Professor Henry Srebrnik

Professor Henry Srebrnik

Thursday, August 09, 2012

Is an Indian-Israeli-Russian Entente Being Formed?


Henry Srebrnik, [Toronto] Jewish Tribune

Is it too far-fetched to imagine an Israeli-Indian-Russian alliance some day?

If one were to take seriously political scientist Samuel Huntington’s famous “clash of civilizations” theory of international relations -- that people’s cultural and religious identities will be the primary source of conflict in the 21st century -- then clearly, given how Israel is surrounded by a mostly hostile Islamic world, its “natural” allies would be those countries whose interests also collide with the Muslim world.

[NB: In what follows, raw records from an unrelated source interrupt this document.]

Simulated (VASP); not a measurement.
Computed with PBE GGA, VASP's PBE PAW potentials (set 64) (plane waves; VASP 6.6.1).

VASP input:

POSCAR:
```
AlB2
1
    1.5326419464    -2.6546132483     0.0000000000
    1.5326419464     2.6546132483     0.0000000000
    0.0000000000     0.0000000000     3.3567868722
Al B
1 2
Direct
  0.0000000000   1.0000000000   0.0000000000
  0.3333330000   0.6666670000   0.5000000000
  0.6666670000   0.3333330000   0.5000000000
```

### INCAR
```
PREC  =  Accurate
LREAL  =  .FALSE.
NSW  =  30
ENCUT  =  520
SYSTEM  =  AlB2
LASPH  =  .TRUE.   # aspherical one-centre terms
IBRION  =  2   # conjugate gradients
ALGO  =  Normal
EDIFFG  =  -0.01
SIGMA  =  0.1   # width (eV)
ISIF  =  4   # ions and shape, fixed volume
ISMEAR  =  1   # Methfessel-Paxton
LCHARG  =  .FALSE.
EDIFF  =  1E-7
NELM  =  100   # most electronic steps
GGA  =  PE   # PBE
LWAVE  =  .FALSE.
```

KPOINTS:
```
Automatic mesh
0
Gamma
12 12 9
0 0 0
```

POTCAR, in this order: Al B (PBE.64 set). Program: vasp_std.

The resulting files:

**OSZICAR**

Of these, the major ones are India and Russia.


Orthodox Christian Russia lies north of the Islamic civilization in the Caucasus and central Asia. It has already retreated from the five Muslim states of Kazakhstan, Kyrgyzstan, Tajikistan, Turkmenistan, and Uzbekistan following the collapse of the Soviet Union.


Russia has fought two bloody wars to maintain control of Chechnya. Terrorism remains a constant there and in neighbouring Dagestan and Ingushetia.


The Indian subcontinent has been the scene of Hindu-Muslim clashes for more than a millennium, and even its partition into the two states of India and Pakistan in 1947 has not ended the enmity.


They have gone to war three times and came close to engaging in major hostilities many times more. The Muslim-majority but Indian-ruled state of Kashmir remains a major bone of contention. Tens of thousands of people have been killed there in the years of strife.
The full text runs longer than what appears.